Qui Tam Law: The Whistleblower's Sword

 

Connecting state and local government leaders

Frauds committed against the E-Rate program often are addressed under federal and state qui tam, or whistleblower, laws that allow private citizens to recover part of the funds that a company or individual has taken from the government by fraud.

Frauds committed against the E-Rate program often are addressed under the federal and state qui tam, or whistleblower, laws.

Qui Tam by the Numbers

  • Between fiscal years 1987 and 2005, settlements and judgments in favor of the federal government as a result of qui tam, or whistleblower, cases brought under the Federal Civil False Claims Act amounted to $9.6 billion. The cases accounted for 64 percent of all funds recovered under the law.


  • The Justice Department's Civil Division received 5,129 qui tam False Claims Act cases between fiscal year 1987 and 2005. That figure does not include additional, typically smaller cases brought by U.S. attorneys.


  • A study of 2,490 closed, unsealed cases showed that they were filed in 92 federal district courts. Health care and procurement fraud cases accounted for about 79 percent of all the cases. Total recoveries in health care cases amounted to just over $5 billion, while total recoveries in procurement cases amounted to $1.6 billion.


  • The federal government recovered a median of $784,597 in qui tam cases closed and unsealed between 1987 and 2005. The mean sum recovered was $10 million, which partly reflects the fact that there were 18 cases in which settlements and judgments topped $100 million. Whistleblowers recovered a median of $123,885 from each case in the same period. The mean whistleblower share was $1.7 million.


    Source: Government Accountability Office letter and report to Rep. James Sensenbrenner (R-Wis.), chairman of the House Judiciary Committee, and Chris Cannon (R-Utah), chairman of the Judiciary Subcommittee on Commercial and Administrative Law, Jan. 31, 2006



  • The laws, which date back to common-law principles established in 13th century England, allow private citizens to recover part of the funds that a company or individual has taken from the government by fraud.


    Under the federal qui tam law, the government can recover triple damages.


    Sometimes the defendant pays only double damages, as a result of cooperating with the government.


    The whistleblower, or 'relator,' can receive 10 percent to 30 percent of the funds recovered.

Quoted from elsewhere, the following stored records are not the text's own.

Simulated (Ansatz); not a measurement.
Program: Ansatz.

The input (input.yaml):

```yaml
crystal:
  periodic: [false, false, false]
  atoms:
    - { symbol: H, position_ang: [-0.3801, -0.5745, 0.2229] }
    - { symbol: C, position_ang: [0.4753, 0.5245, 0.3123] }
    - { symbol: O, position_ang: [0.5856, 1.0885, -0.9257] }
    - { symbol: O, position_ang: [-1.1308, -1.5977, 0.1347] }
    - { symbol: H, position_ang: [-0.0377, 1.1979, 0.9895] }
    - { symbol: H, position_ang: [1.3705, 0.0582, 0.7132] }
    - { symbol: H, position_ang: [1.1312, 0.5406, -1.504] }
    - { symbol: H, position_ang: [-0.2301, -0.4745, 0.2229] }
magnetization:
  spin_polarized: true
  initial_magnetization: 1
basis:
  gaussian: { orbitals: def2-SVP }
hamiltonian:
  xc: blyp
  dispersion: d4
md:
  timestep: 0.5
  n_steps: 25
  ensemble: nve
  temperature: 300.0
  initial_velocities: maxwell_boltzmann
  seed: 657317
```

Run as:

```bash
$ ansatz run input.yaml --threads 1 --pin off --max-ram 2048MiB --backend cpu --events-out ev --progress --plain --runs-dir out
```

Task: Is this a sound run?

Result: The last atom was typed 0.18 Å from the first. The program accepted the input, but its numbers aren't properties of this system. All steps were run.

    The main federal qui tam law'the Federal Civil False Claims Act'dates back to 1863. President Abraham Lincoln sought to enlist private citizens and their attorneys in the struggle against military contractors who sold rancid beef, broken rifles, lame horses, unseaworthy ships and other defective products.


    The 'Lincoln Law' spawned few cases, however, because of the legal risks and costs whistleblowers faced. Congress further weakened the law in 1943, and it fell into disuse until the military buildup of the 1980s.


    By 1985, nine of the top 10 military contractors were under criminal indictment, and Uncle Sam reached for the qui tam hammer again.


    With bipartisan support and President Ronald Reagan's approval, Congress amended the law in 1986 and ushered in a new era of whistleblower activity.


    Under the False Claims Act's qui tam process, a whistleblower collects evidence about a fraud and presents it to the Justice Department in the form of a request for federal intervention in the case.


    If Justice's Civil Division or the local U.S. Attorney's Office decides that the evidence is strong and the potential recovery large, the government joins the case and usually takes over the probe.


    Once the Justice Department gets involved in the case, the investigation is sealed to protect the probe itself, the reputation of the potential defendants and the whistleblower. However, the underlying fraud is not sealed.


    After the federal attorneys and the FBI gather more evidence, they generally call in the targets of the investigation for a meeting at which the government presents a summary of the case.


    The defendants then have the option of rejecting the government's offer of a plea bargain and contesting the charges in a trial.


    However, defendants usually take the plea bargain, according to attorneys who specialize in the field. As a general rule, Justice attorneys and FBI investigators, as well as the whistleblowers and their lawyers, routinely have collected such conclusive evidence that a courtroom battle would be fruitless and expensive, attorneys say.


    Justice does, at times, include criminal counts in its settlement agreements, to which the corporations and individuals plead guilty.


    The department also sometimes specifies that corporations who are defendants adopt strict compliance programs and ethics rules.


    Justice attorneys generally have their pick of qui tam cases, because the department's resources for the civil cases are limited and many cases come over the transom. 'This isn't low-hanging fruit, it's fallen fruit,' said one specialist in the field.